It’s just the thing conservative author, commentator and self-described polemicist Ann Coulter is known for: Dividing her audiences.
Coulter was scheduled to speak before an audience gathered at the University of Ottawa’s Marion Hall Tuesday evening.
Instead, security concerns raised by the university kept the Republican firebrand from speaking.
Organizers pulled the plug on the speaking engagement because there were just too many people — too many of whom were just too rowdy.
“At a university, instead of free speech, censorship,” said Ezra Levant, a Canadian conservative writer, lawyer and blogger who was scheduled to introduce Coulter.
Coulter was at the university for the second stop of her Canadian speaking tour to dish on political correctness,
media bias and freedom of speech.
The announcement was greeted with shouts of “Shame” and “We want Ann” from about 100 people who had managed to get into the hall. Outside, other students celebrated: Nananana, nanana, Goodbye Ann Coulter.”
Coulter expressed her outrage at the unfolding of events in Ottawa in interviews with the U.S. media.
“This has never happened before,” she told The Washington Times Tuesday night. “I go to the best schools, Harvard, the Ivy League and those kids are too intellectually proud to threaten speakers.”
Calling the University of Ottawa a “bush league” institution, Coulter said “their IQ points-to-teeth ratio must be about 1-to-1.”
Police were called by the university to assist after students of all political stripes descended upon the auditorium to hear the talk — some of them lining up for more than two hours in the rain — only for it to be cancelled a half-hour after it was due to begin.

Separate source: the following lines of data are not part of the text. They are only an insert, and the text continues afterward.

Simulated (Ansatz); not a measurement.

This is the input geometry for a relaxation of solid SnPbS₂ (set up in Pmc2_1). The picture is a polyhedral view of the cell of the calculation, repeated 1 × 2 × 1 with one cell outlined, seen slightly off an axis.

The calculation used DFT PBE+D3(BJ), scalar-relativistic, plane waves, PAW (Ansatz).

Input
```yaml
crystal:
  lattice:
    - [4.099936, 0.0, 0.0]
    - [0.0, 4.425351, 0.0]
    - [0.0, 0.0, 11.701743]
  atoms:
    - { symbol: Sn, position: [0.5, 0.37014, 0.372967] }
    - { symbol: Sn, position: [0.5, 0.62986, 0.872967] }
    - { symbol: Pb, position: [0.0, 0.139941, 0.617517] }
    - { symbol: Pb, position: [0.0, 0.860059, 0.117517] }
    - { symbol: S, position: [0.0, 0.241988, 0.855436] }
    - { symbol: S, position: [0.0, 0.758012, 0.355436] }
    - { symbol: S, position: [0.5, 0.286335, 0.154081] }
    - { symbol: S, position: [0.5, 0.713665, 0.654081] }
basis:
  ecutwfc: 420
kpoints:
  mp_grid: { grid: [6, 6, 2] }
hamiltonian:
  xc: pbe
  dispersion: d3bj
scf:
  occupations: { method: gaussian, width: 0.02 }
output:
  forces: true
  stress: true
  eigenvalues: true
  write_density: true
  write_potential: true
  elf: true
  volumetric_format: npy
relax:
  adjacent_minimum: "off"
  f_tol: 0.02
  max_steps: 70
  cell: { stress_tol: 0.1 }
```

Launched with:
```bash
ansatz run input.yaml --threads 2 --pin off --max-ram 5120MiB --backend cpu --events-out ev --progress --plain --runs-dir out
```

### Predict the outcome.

More than 2,000 people tried to get into the event, several times the capacity of the venue.
“We were called to ensure the crowd left in an orderly fashion,” said Ottawa police Sgt. Rob Gilchrist. No arrests were made and no injuries were reported.
Hundreds of people pooled into the lobby in an attempt to get into the auditorium. Organizers, who turned away those who didn’t register ahead of time, had allowed about 200 people into the auditorium when the fire alarm was pulled minutes before the talk was set to start.
The cancellation is regarded as a victory among those who showed up to protest the presence of Coulter, who is known for her inflammatory comments. She has been quoted as saying, among other things, Muslims shouldn’t be allowed to travel in airplanes and should use flying carpets instead.
Groups gathered outside the building chanting “This is what free speech looks like” while the crowd inside could be heard chanting “We want Ann” after it was announced the event was cancelled at 8:15 p.m.
Organizers painted the cancellation as disgraceful. “Francois Houle got his wish,” Levant said of the University’s provost and vice president. “He telegraphed to the community that University of Ottawa is not a place for free debate.”
Houle had earlier sent Coulter a letter suggesting she brush up on the limits of free speech in Canada, adding that promoting hatred could lead to criminal charges. Coulter reacted angrily to the letter, saying Houle had threatened to charge her with a crime.
The university’s student federation also vehemently opposed Coulter’s appearance, banning posters advertising the talk from the University Centre building.
The event followed her Monday visit to London, Ont. where little of her speech touched on Canadian issues. Instead, she verbally attacked gay rights activists, the mainstream media and the Barack Obama administration.
Her Canadian tour will wrap up at the University of Calgary on Thursday.